Entertainment

Arts Q&A: Turner Prize-winning artist Emma Campbell on her photographic journey, pet hates and favourite gigs

Jenny Lee puts performers and artists on the spot about what really matters to them. This week, Turner-prize winning artist and activist Emma Campbell

Emma Campbell, pictured with her photographs which are part of A Bigger Picture exhibition, currently running at Belfast's Golden Thread Gallery. Picture by Hugh Russell
Emma Campbell, pictured with her photographs which are part of A Bigger Picture exhibition, currently running at Belfast's Golden Thread Gallery. Picture by Hugh Russell Emma Campbell, pictured with her photographs which are part of A Bigger Picture exhibition, currently running at Belfast's Golden Thread Gallery. Picture by Hugh Russell

1. When did you think about a career in art and what were your first steps into it?

I studied art foundation at Ulster University and loved photography so much I studied documentary in Newport, Wales. I started shooting at gigs and worked as a picture researcher/editor for the BBC and newspapers. In London I built a portfolio photographing gigs, drag queens, music festivals for newspapers and the BBC and then for the festivals themselves. I came back after about 10 years because I wanted to get back into the social justice side of things, and so here I am 10 years later getting to work on projects I am emotionally and politically invested in.

2. Best gigs you've been to?

I remember sobbing in unison with Damon Albarn and the crowd singing To the End at the Blur reunion performance in Glastonbury 2009 and being moved to tears by Kae Tempest's People's Faces there a few years ago.

On a more personal note, Amanda Palmer invited Alliance for Choice activists along to her gig in the Ulster Hall in October 2019 – the day after decriminalisation of abortion. She has some really raw and incredible songs about motherhood, sexual violence and abortion. My friend Clodagh and I were hanging on to each other, wailing and sobbing. We were in bits.

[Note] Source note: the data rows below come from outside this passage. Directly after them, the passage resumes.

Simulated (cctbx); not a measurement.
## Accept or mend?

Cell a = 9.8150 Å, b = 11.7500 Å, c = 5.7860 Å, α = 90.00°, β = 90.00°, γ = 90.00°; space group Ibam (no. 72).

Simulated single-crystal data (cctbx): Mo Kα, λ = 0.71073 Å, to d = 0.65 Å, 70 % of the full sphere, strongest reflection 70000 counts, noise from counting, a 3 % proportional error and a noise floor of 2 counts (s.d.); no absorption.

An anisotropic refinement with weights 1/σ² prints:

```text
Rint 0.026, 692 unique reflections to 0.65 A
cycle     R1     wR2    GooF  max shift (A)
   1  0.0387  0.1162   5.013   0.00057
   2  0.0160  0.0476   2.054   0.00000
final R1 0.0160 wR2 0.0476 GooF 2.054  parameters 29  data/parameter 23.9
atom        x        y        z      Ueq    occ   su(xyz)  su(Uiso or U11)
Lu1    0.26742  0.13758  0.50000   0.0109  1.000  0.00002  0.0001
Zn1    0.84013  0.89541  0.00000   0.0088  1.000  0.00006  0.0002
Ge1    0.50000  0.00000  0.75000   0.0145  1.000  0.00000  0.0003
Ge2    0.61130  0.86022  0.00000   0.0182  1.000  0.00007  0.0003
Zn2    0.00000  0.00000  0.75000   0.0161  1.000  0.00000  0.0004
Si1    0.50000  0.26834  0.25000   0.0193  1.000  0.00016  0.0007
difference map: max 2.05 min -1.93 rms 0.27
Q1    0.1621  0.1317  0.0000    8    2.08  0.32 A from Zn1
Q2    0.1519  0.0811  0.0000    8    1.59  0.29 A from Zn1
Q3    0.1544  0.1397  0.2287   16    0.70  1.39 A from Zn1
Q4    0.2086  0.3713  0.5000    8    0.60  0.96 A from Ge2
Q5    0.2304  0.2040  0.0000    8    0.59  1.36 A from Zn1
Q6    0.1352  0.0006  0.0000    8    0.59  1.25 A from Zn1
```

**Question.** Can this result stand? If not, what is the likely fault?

3.Fantasy wedding/birthday party band?

Dolly Parton.

4. The record you would take to a desert island?

There is a West End recording of the Jesus Christ Superstar musical where Alice Cooper is Herod. I love every chord of that blasphemic rock opera, it's got big queer energy.

5. And the book you would take to a desert island?

Midnight's Children by Salman Rushdie bears re-reading. I love magic realism, it's often a more satisfying way to understand the emotional landscape of characters. Although a collected anthology of Terry Pratchett would also do the job.

6. Top three films?

Cabaret, Wong Kar-wai's In the Mood for Love and Portrait of a Lady on Fire. It's a film about the queer female gaze, about looking, about art and it even has an abortion storyline and witchy undertones. How could I not love it?

7. Worst film you've seen?

My partner loves romantic comedy, but I hate predictable films. I just rarely see anything like myself or my friends or even anything aspirational in them, I loathe most gore-horror as well - my photographic memory is too strong - so maybe the Hostel franchise is the worst.

8. Favourite authors?

Angela Carter, Naomi Klein and Arundhati Roy.

9. Sports you most enjoy?

Roller derby was my favourite until I broke my ankle. So now it's dancing and I love a bit of sea swimming too.

10. Ideal holiday destination?

Anywhere that has some easy to get to nature walks but also a wealth of cultural activities. I'm just back from Iceland and it hit the spot, but I love Barcelona and Berlin too.

11. Pet hates?

Chewing gum and mints - the smell makes me gag. Also, parties who get people to vote against their own interests by appealing to fear, especially national identity.

12. What's your favourite:

Dinner? Shellfish. Sure, our poor ancestors in Belfast kept themselves alive on oysters.

Dessert? I had an incredible mango pudding in Thailand once.

Drink? A good strong, ethically sourced brewed coffee.

13. Who is your best friend and how do you know each other?

This is tough, I think like most people now I have a best friend from primary school, high school, uni and a few work ones. But unlike most, I have an art wife. Mine is Clodagh from Array and like my other besties, she is someone I am comfortable being my full self with. We met at late night art in Belfast.

14. Is there a God?

We are tiny parts of a universal whole and we are here because of beautiful and chaotic natural phenomena. It never made any sense to me that there is some old dude, that only a fraction of the world's population have followed to the letter, whilst all the other religions have got it wrong.

:: Emma Campbell's work is currently appearing in A Bigger Picture at Belfast's Golden Thread Gallery, one of the events in this month's Belfast Photo Festival (Belfastphotofestival.com). Emma, together with her colleagues in the Turner-award winning Array Collective will be performing at Glastonbury Festival and opening a show at Galway Arts Centre this summer.